Geometry - Construction and Loci

A gardener wants to plant a tree that is: (1) More than 5m from a fixed post P, and (2) Closer to fence AB than to fence AC. Using a scale of 1cm : 1m, shade the region where the tree can be planted.

1. Draw a circle with center P and radius 5cm. The area outside this circle satisfies condition 1. 2. Construct the angle bisector of the angle at vertex A (where fences AB and AC meet). The region on the side of the bisector closer to AB satisfies condition 2. 3. Shade the intersection of the area outside the circle and the side of the bisector closer to AB.

Condition 1 defines a locus based on a fixed point, which is a circle. 'More than' means the exterior region. Condition 2 defines a locus equidistant from two intersecting lines, which is an angle bisector. The 'closer to' requirement indicates one side of that bisector.

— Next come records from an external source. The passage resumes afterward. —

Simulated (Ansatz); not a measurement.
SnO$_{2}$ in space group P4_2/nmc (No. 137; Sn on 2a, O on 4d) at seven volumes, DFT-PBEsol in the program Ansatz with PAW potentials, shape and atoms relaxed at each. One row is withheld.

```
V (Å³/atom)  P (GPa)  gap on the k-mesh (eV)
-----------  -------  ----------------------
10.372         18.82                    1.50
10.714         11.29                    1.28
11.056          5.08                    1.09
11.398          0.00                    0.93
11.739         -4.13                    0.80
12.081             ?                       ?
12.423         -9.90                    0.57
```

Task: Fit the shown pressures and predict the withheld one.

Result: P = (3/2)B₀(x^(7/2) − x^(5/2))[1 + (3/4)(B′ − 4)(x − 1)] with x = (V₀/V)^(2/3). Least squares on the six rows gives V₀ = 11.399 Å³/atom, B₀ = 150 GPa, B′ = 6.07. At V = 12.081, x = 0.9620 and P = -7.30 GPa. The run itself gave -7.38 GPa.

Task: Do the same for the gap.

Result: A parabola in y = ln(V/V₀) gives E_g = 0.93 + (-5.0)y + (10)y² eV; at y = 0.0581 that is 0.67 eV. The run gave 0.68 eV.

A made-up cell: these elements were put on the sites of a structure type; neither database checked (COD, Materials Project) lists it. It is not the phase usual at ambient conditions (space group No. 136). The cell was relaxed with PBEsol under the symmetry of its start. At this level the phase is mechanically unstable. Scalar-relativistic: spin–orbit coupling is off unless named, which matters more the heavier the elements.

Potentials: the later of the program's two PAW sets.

Construct a triangle ABC where AB = 8cm, AC = 6cm, and BC = 7cm. Then, construct the locus of points inside the triangle that are exactly 3cm from vertex A.

1. Draw line AB = 8cm. 2. Set compass to 6cm, draw an arc from A. 3. Set compass to 7cm, draw an arc from B. The intersection is point C. Join AC and BC. 4. To find the locus 3cm from A, set the compass to 3cm and draw an arc inside the triangle with the needle at point A.

This problem combines basic triangle construction using SSS (Side-Side-Side) criteria with the definition of a locus from a fixed point. The locus is a circular arc centered at A with a radius of 3cm.

The scale of a map is 1:25,000. If the distance between two towns on the map is 4cm, calculate the actual distance in kilometers.

1. Actual distance in cm = $4 \times 25,000 = 100,000$ cm. 2. Convert to meters: $100,000 \div 100 = 1,000$ m. 3. Convert to km: $1,000 \div 1,000 = 1$ km.

To convert map distance to real distance, multiply by the scale factor $n$. Then, use the conversions $100\text{cm} = 1\text{m}$ and $1000\text{m} = 1\text{km}$ to reach the required units.